The Nigerian Naira held steady against the US Dollar on Thursday, March 19, 2026, as the foreign exchange market responded to rising global oil prices and a strong buildup in the country’s external reserves.

At the Nigerian Foreign Exchange Market (NFEM), the currency showed early resilience during morning trading, settling at an average of ₦1,357.11 to the dollar—only a slight movement from Wednesday’s close. Trading activity remained firm, supported by recent interventions from the Central Bank of Nigeria (CBN).

The relative stability at the official window follows a sharp rise in Nigeria’s gross external reserves, which recently climbed to a 13-year high of $50.03 billion. CBN Governor Olayemi Cardoso noted that the increase provides sufficient “firepower” to manage volatility, even as geopolitical tensions in the Middle East push Brent Crude prices above $100 per barrel.

In the parallel market, the naira also remained firm. Bureau De Change operators across key locations—including Lagos (Ikeja and Lagos Island) and Abuja (Wuse Zone 4)—quoted the dollar at ₦1,410 for buying and ₦1,415 for selling.

The gap between official and parallel market rates continues to draw attention. Although it has narrowed significantly since reforms introduced in mid-2025, a difference of about ₦53 to ₦58 persists. Analysts link this to sustained demand from small businesses and individuals covering international school fees and travel expenses.
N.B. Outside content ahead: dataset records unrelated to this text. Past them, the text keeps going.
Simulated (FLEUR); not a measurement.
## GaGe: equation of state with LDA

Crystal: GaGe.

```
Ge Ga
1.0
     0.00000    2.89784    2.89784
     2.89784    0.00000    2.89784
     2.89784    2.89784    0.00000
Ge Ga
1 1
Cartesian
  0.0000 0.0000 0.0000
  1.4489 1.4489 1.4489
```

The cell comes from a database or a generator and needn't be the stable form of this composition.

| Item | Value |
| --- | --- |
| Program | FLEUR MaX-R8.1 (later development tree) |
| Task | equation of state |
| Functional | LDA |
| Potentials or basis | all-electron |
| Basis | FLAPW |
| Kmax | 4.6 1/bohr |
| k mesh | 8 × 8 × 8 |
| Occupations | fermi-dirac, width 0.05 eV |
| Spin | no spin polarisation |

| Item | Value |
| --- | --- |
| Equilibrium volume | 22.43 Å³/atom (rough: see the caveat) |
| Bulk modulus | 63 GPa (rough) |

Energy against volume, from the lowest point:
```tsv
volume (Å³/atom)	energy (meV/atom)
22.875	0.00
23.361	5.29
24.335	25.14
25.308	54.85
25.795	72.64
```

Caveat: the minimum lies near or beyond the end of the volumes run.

Despite the current stability, the CBN has urged caution, particularly regarding the risk of “imported inflation.” The bank noted that while higher oil prices boost foreign exchange earnings, they could also increase the cost of energy and transportation—putting pressure on inflation, which recently eased to 15.06%.

Market analysts say the naira is now in a “consolidation phase.” With the Dangote Refinery ramping up operations to around 700,000 barrels per day, demand for foreign exchange to import fuel is expected to decline, potentially strengthening the currency in the months ahead.